The U.S. Chamber of Commerce is ramping up a partnership to support the controversial proposed Keystone XL pipeline, which would carry crude from Canada's oil sands to Texas refineries.
The Chamber is recruiting businesses in Minnesota and other parts of the Midwest to promote North American fuel supplies. Sixteen Minnesota businesses have joined a regional effort to promote the controversial pipeline. The group, Partnership to Fuel America, will campaign in Minnesota and 10 other Midwestern states.
High fuel costs affect customers, from families to truckers, said Dan Dorman, a former Minnesota State Representative and owner of a tire company in Albert Lea.
"Particularly the independent truckers, are hard-hit by those costs, and that impacts our business, impacts the number of people we're able to employ, so there's quite a trickle down from there."

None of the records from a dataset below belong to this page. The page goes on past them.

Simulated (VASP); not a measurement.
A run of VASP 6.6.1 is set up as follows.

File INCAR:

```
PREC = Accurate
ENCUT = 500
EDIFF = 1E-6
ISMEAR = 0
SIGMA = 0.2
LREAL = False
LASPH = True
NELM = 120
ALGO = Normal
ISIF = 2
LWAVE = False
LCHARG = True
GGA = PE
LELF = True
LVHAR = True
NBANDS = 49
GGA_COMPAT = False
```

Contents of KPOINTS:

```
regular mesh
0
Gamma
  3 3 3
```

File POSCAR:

The pipeline company has done a good job of mitigating risks posed by the pipeline, Dorman said. Critics say a spill from the pipeline could contaminate the Ogalalla Aquifer in South Dakota, Nebraska and other states.
Dorman said TransCanada, the company that wants to build the 1,700-mile pipeline, acknowledges environmental risks involved with the plan. But he says for now, the economy needs oil.
"In the long run, people talk about different fuels, renewables, wind, whatever it is," Dorman said. "We need petroleum to help not only our local economy but our nationwide economy. So I think those risks are acceptable."